Back home from Uttarakhand, Guj official says Narendra Modi govt claims 'cheap stunt'

Written by Parimal Dabhi | Gandhinagar | Updated: Jun 26 2013, 18:17pm hrs
The state government's efforts to bring back Gujarati pilgrims from flood-ravaged Uttarakhand have left many unimpressed, among them one of its own engineers who too was stranded there along with family members and friends for days.

Mahesh Mevada (52), an executive engineer with the state's Roads & Buildings Department, had gone on the pilgrimage along with his wife Harsha (44), dentist daughter Riddhi (24) and some friends. All of them have returned home after spending around nine nightmarish days in Uttarakhand.

They say the arrangements made by the Gujarat government was nothing but a "cheap publicity stunt".

The Mevadas set out from Gujarat on June 8 and were at Kedarnath on June 16 when the calamity struck. "We found our way through floods and jungles to Ramvada village, from where we were brought to Fata by a rescue helicopter, without food and proper potable water. Ultimately, we reached Haridwar on June 22," says Mahesh, who says he was down with fever and low blood pressure then.

At Haridwar, the Mevadas were joined by Harsha's brother Bharat Suthar, who had rushed from Ahmedabad to Uttarakhand after hearing about the calamity.

The Mevadas, Suthar and their friends stayed overnight at Shantikunj Ashram of Gayatri Parivar in Haridwar where the Gujarat government had set up a camp for stranded pilgrims. "Till Haridwar, we saw no signs of the Gujarat government's rescue and relief operations," Mahesh says.

Since the family wanted to go home at the earliest, they were ready to charter a flight back for Rs 4.5 lakh, says the engineer. "But state government officials there told us a flight arranged by them would take us back for free. For the next 2-3 hours, nothing happened. Suddenly, we were told the flight had been cancelled and we would be going by train in a sleeper coach," he adds.

Harsha said they agreed since they did not want to take the bus which the government official also offered.

Suthar says, "An official accompanied us on a bus to the station and put us on a general coach in which even fans were not functional. We protested initially but were told that under the circumstances, this was the best bet. But then we were not given any identity proof by the authorities that could establish that we were one of the flood victims."

According to Harsha, throughout the journey the ticket examiners kept asking them for proof to show they were stranded pilgrims from Uttarakhand.

"At Mehsana, one Railway Protection Force official threatened to penalise us for illegally occupying the coach. All this happened because we were not given any identity proof," Mahesh says.

Harsha says she overheard people at Fata saying that had this tragedy struck Gujarat, the Modi administration would have managed it excellently. "And I was feeling proud of my state. But after our experience, I think the state government should have done concrete work instead of making cheap publicity stunts for photo-ops," says Harsha.
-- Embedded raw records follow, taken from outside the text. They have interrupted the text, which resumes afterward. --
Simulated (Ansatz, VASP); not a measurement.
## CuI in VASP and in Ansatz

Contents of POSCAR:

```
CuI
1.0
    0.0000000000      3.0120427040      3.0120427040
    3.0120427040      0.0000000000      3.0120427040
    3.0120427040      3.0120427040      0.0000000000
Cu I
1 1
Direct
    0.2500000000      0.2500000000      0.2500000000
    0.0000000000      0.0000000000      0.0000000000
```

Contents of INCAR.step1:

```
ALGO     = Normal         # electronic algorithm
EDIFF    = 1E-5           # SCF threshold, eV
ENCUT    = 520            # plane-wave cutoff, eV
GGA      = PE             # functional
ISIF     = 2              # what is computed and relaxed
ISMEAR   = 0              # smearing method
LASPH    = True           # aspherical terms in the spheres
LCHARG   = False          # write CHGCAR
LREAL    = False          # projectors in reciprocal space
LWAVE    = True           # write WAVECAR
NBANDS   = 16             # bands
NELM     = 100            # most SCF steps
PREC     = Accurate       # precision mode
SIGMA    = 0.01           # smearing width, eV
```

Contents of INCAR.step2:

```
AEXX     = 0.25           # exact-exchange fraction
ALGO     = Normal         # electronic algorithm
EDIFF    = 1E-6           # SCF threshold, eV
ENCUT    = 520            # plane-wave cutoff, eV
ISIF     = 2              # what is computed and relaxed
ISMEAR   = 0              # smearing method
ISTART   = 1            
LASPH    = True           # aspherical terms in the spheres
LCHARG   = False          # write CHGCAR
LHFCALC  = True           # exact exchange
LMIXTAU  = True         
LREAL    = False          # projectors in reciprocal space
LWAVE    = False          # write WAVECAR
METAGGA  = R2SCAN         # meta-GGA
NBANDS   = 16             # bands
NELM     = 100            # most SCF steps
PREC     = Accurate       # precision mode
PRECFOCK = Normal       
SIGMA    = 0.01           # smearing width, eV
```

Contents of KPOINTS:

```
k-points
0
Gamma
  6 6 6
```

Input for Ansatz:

When contacted on phone, Bipin Bhatt, a special officer of the Gujarat government camping in Haridwar, says, "Everyone cannot get a flight. What is important is to send them back home at the earliest by whatever mode. We sent them (Mevadas and others) in a coach that was provided to us by the railways. As for what happened to them during the journey, in such circumstances such things happen."

"People have too high expectations," he adds.